Da Mail & Guardian del 19/07/2006
Originale su http://www.mg.co.za/articlePage.aspx?articleid=278114

Somali government: Islamists are plotting to attack us

Baidoa, Somalia - Somalia's prime minister accused the lawless nation's powerful Islamist movement on Wednesday of planning to attack the seat of the weak transitional government, raising already heightened tensions.

Prime Minister Ali Mohamed Gedi said Muslim militia had moved to within 40km of the government's base in Baidoa, north-west of Mogadishu, and intended to strike the town in violation of a truce.

The Islamists furiously denied the charge, but allowed that forces loyal to Supreme Islamic Council of Somalia (SICS), which seized the capital from a United States-backed warlord alliance last month after fierce battles, were near Baidoa.

Gedi said "several" Islamic fighters with around 30 battlewagons -- machine gun-mounted pick-ups also known as "technicals" -- had positioned themselves in the town of Buurhakana, south-east of Baidoa, and were plotting an attack.

"It's very clear they are planning to attack the transitional federal government," he said. "The national security forces are on high alert in order to protect the government, Baidoa town and people of Somalia."

"They arrived in Buurhakana last night and their movement continues," Gedi told Agence France-Presse (AFP) in an interview. "They are going back and forth, most probably bringing in arms."

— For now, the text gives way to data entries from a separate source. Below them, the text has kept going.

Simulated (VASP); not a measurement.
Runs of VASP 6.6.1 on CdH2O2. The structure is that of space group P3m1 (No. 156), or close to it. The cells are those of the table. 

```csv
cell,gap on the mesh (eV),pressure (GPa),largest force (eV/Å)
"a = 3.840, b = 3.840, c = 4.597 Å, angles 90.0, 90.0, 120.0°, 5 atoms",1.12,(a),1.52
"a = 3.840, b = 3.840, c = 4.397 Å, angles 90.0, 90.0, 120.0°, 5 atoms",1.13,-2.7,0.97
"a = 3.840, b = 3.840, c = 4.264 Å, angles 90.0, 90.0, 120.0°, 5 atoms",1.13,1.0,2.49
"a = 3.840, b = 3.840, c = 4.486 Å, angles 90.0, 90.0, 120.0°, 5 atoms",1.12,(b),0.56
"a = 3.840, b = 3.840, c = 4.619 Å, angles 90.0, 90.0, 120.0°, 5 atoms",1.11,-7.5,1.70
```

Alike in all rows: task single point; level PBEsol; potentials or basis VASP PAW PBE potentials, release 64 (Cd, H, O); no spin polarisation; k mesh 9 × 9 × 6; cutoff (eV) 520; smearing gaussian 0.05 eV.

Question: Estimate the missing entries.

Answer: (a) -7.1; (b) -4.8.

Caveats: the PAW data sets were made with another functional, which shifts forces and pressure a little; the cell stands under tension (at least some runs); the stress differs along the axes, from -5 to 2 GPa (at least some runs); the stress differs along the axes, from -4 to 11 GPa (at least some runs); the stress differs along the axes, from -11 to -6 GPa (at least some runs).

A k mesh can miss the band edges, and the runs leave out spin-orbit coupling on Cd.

But a senior SICS cleric in Mogadishu rejected the claim, saying Islamic gunmen were in Buurhakana only to collect 135 militiamen previously loyal to the government, who defected and asked to be brought to the capital.

"We have no intentions to attack Baidoa. The allegations of the government are unfounded," the cleric told AFP. "We are consolidating our power in areas we control," he said.

"Those who defected from Baidoa requested transportation to come to Mogadishu and we are facilitating," he told AFP on condition of anonymity.

Tension between the government and Islamists has run high since the Muslim militia took control of Mogadishu in June and have since expanded their rule, challenging the authority of the largely powerless government.

The rise of the Islamists has also alarmed the west, which fears "creeping Talibanisation" in Somalia and that matters could disintegrate and further engulf the country in turmoil, potentially starting a regional conflict.

It was not immediately clear if the new development would affect Arab League-sponsored talks aimed at calming the situation, which the government agreed to on Monday after boycotting a planned weekend session in Sudan.